On Wednesday, January 15, President Trump and Chinese Vice Premier Liu He met in the White House to sign a trade deal called “Phase One” as part of a wider negotiation that may span months or years. The public reaction to this agreement mostly expressed confusion and shock from both sides of the political spectrum as reporters wondered, aghast, why Trump thinks this is “the biggest deal anybody has ever seen.” 
The deal is fundamentally to reduce U.S. tariffs on Chinese goods, while China, in return, will buy more American products. They will also consider reducing their brutal terms on which foreign companies conduct commerce, including negligence of “U.S. complaints about intellectual property practices.” 
In the next two years, China will spend at least $200 billion on American goods, in addition to purchases in manufacturing, energy and agricultural products. Meanwhile, the U.S. will reduce tariff rates (set in September) by 50% on $120 billion worth of Chinese products. Regarding currency, China has pledged to “refrain from competitive devaluation” on penalty of increased U.S. tariffs. Both countries have agreed to continue discussing how to enforce these terms, but they have already established a basic process for penalizing violations with tariffs.
Previously, U.S. companies were forced to share their technology with Chinese companies in order to access the Chinese market or obtain licenses and administrative approvals. This resulted in several protests from U.S. companies, calling for stricter protection of copyrights and patents. In Phase One, China has committed to removing such policies, as well as ceasing to support “outbound investment aimed at acquiring foreign technology.” 
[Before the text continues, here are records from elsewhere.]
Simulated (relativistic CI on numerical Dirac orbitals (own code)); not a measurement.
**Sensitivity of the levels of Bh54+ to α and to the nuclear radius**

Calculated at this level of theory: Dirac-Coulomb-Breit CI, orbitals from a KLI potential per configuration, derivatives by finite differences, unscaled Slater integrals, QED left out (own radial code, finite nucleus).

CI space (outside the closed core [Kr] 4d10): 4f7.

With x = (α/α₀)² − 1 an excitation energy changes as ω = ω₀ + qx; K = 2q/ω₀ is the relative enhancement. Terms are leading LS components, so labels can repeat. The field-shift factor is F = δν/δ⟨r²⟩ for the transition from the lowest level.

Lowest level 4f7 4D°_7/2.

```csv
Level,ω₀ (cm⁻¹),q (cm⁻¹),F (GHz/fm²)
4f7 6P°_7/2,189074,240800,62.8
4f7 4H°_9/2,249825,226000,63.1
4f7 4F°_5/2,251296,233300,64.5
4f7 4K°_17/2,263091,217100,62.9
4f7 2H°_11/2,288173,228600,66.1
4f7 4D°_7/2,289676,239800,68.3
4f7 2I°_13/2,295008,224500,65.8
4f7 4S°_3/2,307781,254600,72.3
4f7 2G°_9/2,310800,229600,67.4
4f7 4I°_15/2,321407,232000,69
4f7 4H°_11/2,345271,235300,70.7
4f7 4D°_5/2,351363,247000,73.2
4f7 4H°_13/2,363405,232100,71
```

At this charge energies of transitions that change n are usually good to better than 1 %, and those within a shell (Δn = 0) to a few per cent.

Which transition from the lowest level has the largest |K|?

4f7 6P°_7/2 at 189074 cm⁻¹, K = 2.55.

However, the deal fails to effectively address several significant issues on both sides. First, China’s “Made in China 2025” plan threatens American technology; the program is intended to help the growth of Chinese tech companies, but Washington claims this is solely due to unfair government subsidies. Second, the U.S. has been encouraging its allies to boycott the Chinese tech company Huawei as a result of the trade war. The deal does not acknowledge this problem, which means the Huawei ban will continue. And finally, what is missing from the deal, as aforementioned, is enforcement. With no rules on interpretation and violation, any hope of success is fleeting. 
Therefore, it should come as no surprise that magazines such as The New Yorker lament the ambiguity of Phase One, which leaves uncertain the fate of future negotiation. The deal seems, as Business Insider puts it, “designed to implode.” The vague language, for one, renders its terms “squishy” and “fungible.” In addition, the Democratic party does not even approve of the deal; this ascertains failure should the “political winds” shift positions. 
National Review magazine finds the lack of enforcement especially concerning, since any attempts at imposing these rules on China will likely implode on the U.S. The Trump “will likely accept continued malfeasance (on technology theft, for example), in order to protect the trade balance.” The conservative magazine worries that this, as well as the questionable focus on agricultural exports, gives China too much of an advantage on the U.S. 
On the other hand, Trump’s chief economic adviser, Larry Kudlow, deems this deal “historic” and hopes it will “help grow our economy faster.”  Kudlow promises they have established “very strong enforcement provisions” and “will take proportionate actions” if China violates the deal in any way. He and the rest of Trump’s administration seem to feel confident in its success. However, although the deal signifies an attempt to compromise between the nations, the media’s valid speculations on potential disastrous consequences show skepticism about the deal’s actual effectiveness. The public will continue to hold its breath and hope both governments will work sensibly towards an agreeable outcome to this rocky trade relationship — for the sake of both economies.